6 min read

A Failed Data Recovery Adventure

A Failed Data Recovery Adventure
Photo by Frank R / Unsplash

[This is a post from my old blog posted on 2024-10-07]


For a few months I have been running my second hand HPE ProLiant DL360 Gen9 server. I had it setup with 3 HDD’s. Two 1.2TB HDD’s and one 1.8TB HDD. The two 1.2TB disks were setup in raid1 and the 1.8TB one in just raid0. The raid0 was used as a boot disk for Proxmox and the raid1 was used as the vm storage.

When I installed the disks, the 1.8TB disk gave a predictive failure warning, but I ignored it at the time. Looking back at it now, I should have been more carefull…

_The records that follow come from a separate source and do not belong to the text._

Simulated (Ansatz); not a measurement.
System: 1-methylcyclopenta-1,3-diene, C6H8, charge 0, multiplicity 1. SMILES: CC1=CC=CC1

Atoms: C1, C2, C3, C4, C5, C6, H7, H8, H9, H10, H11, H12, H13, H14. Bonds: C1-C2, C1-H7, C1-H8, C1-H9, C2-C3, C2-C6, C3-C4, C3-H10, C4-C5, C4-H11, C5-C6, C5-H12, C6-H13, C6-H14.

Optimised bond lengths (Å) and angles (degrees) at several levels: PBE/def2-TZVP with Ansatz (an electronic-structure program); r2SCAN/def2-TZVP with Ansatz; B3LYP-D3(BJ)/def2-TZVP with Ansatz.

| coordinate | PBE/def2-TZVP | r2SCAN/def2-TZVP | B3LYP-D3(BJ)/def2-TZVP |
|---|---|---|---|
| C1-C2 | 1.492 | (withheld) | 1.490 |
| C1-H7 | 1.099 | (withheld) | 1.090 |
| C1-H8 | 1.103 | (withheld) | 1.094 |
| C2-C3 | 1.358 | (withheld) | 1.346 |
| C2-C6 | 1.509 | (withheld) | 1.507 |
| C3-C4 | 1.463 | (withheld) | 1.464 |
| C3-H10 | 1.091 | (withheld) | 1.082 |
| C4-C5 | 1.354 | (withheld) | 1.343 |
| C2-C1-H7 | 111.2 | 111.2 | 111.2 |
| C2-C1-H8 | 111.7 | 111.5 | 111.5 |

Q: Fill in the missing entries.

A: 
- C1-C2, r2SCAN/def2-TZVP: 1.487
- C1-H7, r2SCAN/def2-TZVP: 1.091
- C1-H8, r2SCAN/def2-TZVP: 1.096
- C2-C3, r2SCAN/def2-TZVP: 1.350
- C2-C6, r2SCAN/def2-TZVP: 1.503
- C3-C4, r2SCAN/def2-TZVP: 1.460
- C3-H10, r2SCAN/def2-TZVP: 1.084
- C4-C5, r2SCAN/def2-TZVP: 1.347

Last week all my vm’s were shutdown and Proxmox failed to boot. Cue the investigation. It gave an error like when trying to load the initramfs:

Error: failure reading sector 0x...... from 'hd0'

I headed into the Smart Intelligent Provisioning software that comes with the server. After every boot it switched between failed disk and predicted to fail. That did not give me a lot of hope.

First I tried to flash a SystemRescue USB and start a recovering process. It confused me quite a bit since Proxmox uses LVM to manage it’s volumes and I never used it. This was how the devices were setup:

  • /dev/sda1: BIOS boot
  • /dev/sda2: EFI system
  • /dev/sda3: Linux LVM

I wasn’t able to mount sda1 and sda3 and gave the error: wrong fs, bad option, bad superblock. sda2 was mountable but since it is the EFI partition it was not that interesting. I first wanted to try to generate a new initramfs, in the hopes that would fix it but I was not sure how.

I tried a lot of tools on the SystemRescue system, but they either did not give a lot of information or it crashed the disks. For example I tried to run dd and ddrescue, but everytime it reached 8.5GB the disk controller would crash and cause a lot of errors. And since the SystemRescue USB does not have persistant storage it had to be restarted everytime. At this point I thought let’s just try reinstalling Proxmox on some new disks and see how many vm’s I can save.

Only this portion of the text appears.